Your Questions About Solar Powered Fan

Sandra asks…

Its a bit crazy but.. has this been done?

I have an idea to create a hover-board using solar panels & aluminum & 2 solar powered fans if that's possible. What do you think and where can i buy this stuff. Has this been done before?? It'll be able to levitate or hover at least a foot of the ground. Possible or not answer those questions or a few of them and you get 10 points
ok i got the idea from the book im reading the first designed would be for me which would be under 100 pounds as my life goes on i'll be modifying it and maybe with enough like fame or something i could get scientists to help i am only 13 right now so yes it would be carrying a 90 pound girl.
ok can i have more info on the battery charger solar thingy and would aluminum be light enough and of course to answer some of the questions these would take mad skills to be practiced in soft areas at first if i ever manufacture it it would be for like 13 yr olds and over.
ok can i have more info on the battery charger solar thingy and would aluminum be light enough and of course to answer some of the questions these would take mad skills to be practiced in soft areas at first if i ever manufacture it it would be for like 13 yr olds and over.

ssadmin answers:

Its not crazy
you cant do this with a solar panel and batteries that powerful are too heavy
if its just for fun you can do it by using three or four blower fans blowing air into a flat sheet of aluminium each fan would be around 550 watts
use supply from mains
i saw this in an exhibition and it could lift a man standing on it

and you need not lift 1 feet it just lifted around 1 inch from the ground

first build this and perfect this and make it compact and stable

you got to experiment a lot and learn a lot more you are 13 now so start right now and some day you willl make it true

Michael asks…

Will this solar power plan work? Is there any better way to do? is this the right way to use battery?

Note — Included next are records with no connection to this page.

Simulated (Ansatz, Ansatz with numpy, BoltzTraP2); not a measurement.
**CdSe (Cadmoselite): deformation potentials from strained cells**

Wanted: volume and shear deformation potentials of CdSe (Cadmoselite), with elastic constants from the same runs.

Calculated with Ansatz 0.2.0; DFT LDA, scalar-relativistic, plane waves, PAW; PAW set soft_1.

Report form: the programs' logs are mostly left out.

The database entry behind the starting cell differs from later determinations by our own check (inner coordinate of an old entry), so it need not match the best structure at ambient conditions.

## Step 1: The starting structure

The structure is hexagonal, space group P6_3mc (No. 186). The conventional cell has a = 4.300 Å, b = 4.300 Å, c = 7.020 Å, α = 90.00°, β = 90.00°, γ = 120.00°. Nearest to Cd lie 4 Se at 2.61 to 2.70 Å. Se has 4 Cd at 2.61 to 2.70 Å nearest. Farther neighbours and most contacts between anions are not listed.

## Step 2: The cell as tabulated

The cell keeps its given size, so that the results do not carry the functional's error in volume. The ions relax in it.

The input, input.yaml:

This is for my Solar Powered Exhaust Project… its going to be my first one.

I have a used aux fan from mercedes. the motor is rated for 12V 8A. I purchased 20w solar panel of 17v 1.2A. Actually I want turn the fan as long as possibly i can…. but since the wattage of the motor is too large for the panel, it needs a kick start amperage that the panel just not capable to supply.

To overcome this problem, i bought a 7Ah battery, charge control, and a DC timer. So, i will i set the timer off to let panel charge the battery every day from 8am till 2pm, At 2 pm the battery will give a kick start to the motor to move the fan. from that time the fan will be driven by both the battery and the panel directly. the fan will move fast at the beginning until the battery is empty and slower until the dusk.
Does this make sense??
Any other way??
Is this a bad way of using battery??

ssadmin answers:

The battery you bought – is it sealed lead acid? It's not going to last long if you let the fan drain it flat every day. NiMH you can use in such a manner, though. As long as you have the proper charger.

Ken asks…

i am building a pond/waterfall in my backyard. i want to use use solar power for my power source.?

i would like the following to run off of the solar power:

1) automatic lighting (dusk to dawn)
2) waterfall pump (switch)
3) possibly a ceiling fan

ssadmin answers:

Solar powered pond pumps are not yet perfected. Often they work for a very short time and more times, they do not work at all. Run your pump off a 12 volt battery or regular electricity.

Maria asks…

I want to run my house fully on solar power including AC's?

6 indoor lights + 4 outdoor lights + 3 Fans + PC + Printer + TV +Wataer Pump + Wataer Heater.

ssadmin answers:

You need to do a loads list that lists how many watts each of those components draw, and for how many hours a day. You also need to consider if any of them run on 220V instead of 110V (in the US), often the water heater and pump are 220V. You can do that on this calculator, http://www.altestore.com/store/calculators/load_calculator/. Once you know how many watt hours you need a day, you can enter it in the off-grid calculator at http://www.altestore.com/store/calculators/off_grid_calculator/.

Alternately, if you are buying electricity from the electric grid now, you can look at your electric bill and see how many kilowatt hours (kwh) a month you use, and divide it by 30 days to see how much you use a day. Then enter that number in the off-grid calculator.

If you do have access to the electric grid, it doesn't make sense to disconnect from the grid, it is less expensive to continue with them, sell them any extra you make and buy back any more that you need. You would use them as your battery bank.

Also, and most importantly, instead of using solar electric to heat your water, you should get solar water heating instead of using electricity to heat it. It's much more efficient and less expensive. You should also be using CFL or LED lights instead of regular incandescent lights. It'll save you a fortune.

Mary asks…

price of solar power supply for home appliance?

i want to install solar panel for my home appliance such as 3 energy saving light, 3 siling fan, 1 tv and a refrigerator……how may it cost me……?

ssadmin answers:

You probably need to do an engineering study to find out if it would be cost effective. Do you plan on maintaining your connection to the power grid so that you have power during the night? If so, then:

Your refrigerator and lights and fans will draw about 2,5 kw maximum total if they are all on at the same time. A solar system that will generate enough power to net you a $zero electric bill would have to be about 6kw-10kw. During the day, your solar system would power your appliances and generate enough additional power to put back onto the grid, netting a power surplus. Then during low light and night times, your appliances would be drawing power back from the grid at which time you would be drawing on that surplus.

You could probably get by with about a 3kw system if you want to reduce your electric bill, not eliminate it. But which ever route you choose, the payback period may be close to 10-12 years. If it costs your $10,000 and you save $75 per month on your electric bill, the payback period will be 133 months (about 11.3 years). The monthly savings on your electric bill would be going toward paying for the system for the next 11 years. A 3kw system may cost less than $10k.